In June 2016 Pedro decided he would leave his employment and launch his own café

so he started looking for suitable premises. He looked at a small local shopping centre that had a large supermarket and a number of smaller shops that were vacant. He had several conversations with Helen, the landlord for all of the shops in the centre. He said that he wanted to open a café but was worried that there wouldn't be many people visiting the shopping centre because most of the shops were empty. Helen said that the supermarket attracted a lot of customers and that she had signed leases for 2 of the 4 vacant shops with those leases to commence in September. She said, "A butcher is going into one shop and the other will be a bakery." 


"That's great" Pedro replied. "I wouldn't want there to be another café."

Helen said, "We always make sure there is a mix of businesses since it is a small centre."


The lease was to be for a term of 3 years. Pedro made inquiries about whether he could have a right of renewal for a further term of 3 years.


"Don't worry" said Helen. "I'll make sure you are looked after. I like to have long term tenants."


Pedro agreed to lease the shop from 1 July 2016 for a term of 3 years at a monthly rental of $2,000 payable in advance on the first day of the month. Helen and Pedro signed a written lease agreement. The written lease did not include a right of renewal neither did it say anything about the other shops in the centre.
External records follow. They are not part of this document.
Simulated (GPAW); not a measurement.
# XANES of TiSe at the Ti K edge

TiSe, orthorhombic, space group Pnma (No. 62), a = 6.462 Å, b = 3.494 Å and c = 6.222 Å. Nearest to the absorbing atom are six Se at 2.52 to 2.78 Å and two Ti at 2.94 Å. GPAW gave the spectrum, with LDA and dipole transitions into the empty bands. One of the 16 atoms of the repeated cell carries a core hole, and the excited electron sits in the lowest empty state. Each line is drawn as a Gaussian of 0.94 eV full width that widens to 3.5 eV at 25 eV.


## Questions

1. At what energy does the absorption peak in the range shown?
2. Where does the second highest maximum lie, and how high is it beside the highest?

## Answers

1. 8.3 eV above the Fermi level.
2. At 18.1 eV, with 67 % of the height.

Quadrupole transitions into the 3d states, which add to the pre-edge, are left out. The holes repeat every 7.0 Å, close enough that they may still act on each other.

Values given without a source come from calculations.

The bakery opened up as expected in September, but the butcher never entered occupation. Helen had negotiations with a butcher but a lease with the butcher was never signed.


One year later in July 2017 Pedro was at home watching the evening news and discovered that the supermarket in his little shopping centre had gone into liquidation. The supermarket closed its doors and ceased trading at 5pm that same day. Pedro was alarmed as without the supermarket there would be very little passing trade. Pedro's fears were well founded. His trade in July and August was down by 50%. He phoned Helen at the end of August and said that he was having trouble paying the rent as his business had suffered due to the closure of the supermarket. Helen told him that he could pay $1,000 rent for each of September and October.


The bakery was also struggling to attract customers so in September 2017 the bakery started serving coffee, mostly takeaway, but they also put in a couple of small tables and chairs inside and just outside of the bakery.


Pedro complained to Helen but she said that she can't stop the bakery serving coffee and in any event there was nothing in the lease with Pedro that said anything about what the business of the other shops could be and he should stop complaining as she had already reduced his rent for two months


In December 2017 things really turned around for the better. A new vibrant supermarket opened up in the centre and the other smaller vacant shops were leased soon after. All goes well until May 2019 when Helen tells Pedro she won't be renewing his lease and that on 1 June he will need to pay an additional $2,000 for rent still owing from July and August 2017.


Pedro contacts you for advice. He has spent a lot of money renovating his shop as he understood he would be able to renew for a further term of 3 years. He is also outraged that Helen has asked for payment of the $2,000 rent she said she would forgo in 2017. He said that he only entered in the lease because the supermarket was already there and the butcher and baker were going in and she said he would be the only café. Pedro seeks your advice about whether he can renew the lease, whether he has to pay $2,000 and whether he has any claim in relation to the butcher never opening, the first supermarket closing down and the bakery serving coffee. Cite cases and legislation in your advice.


Only answer this questions on the basis of Contract Law. In particular do not consider the potential application of Australian Consumer Law.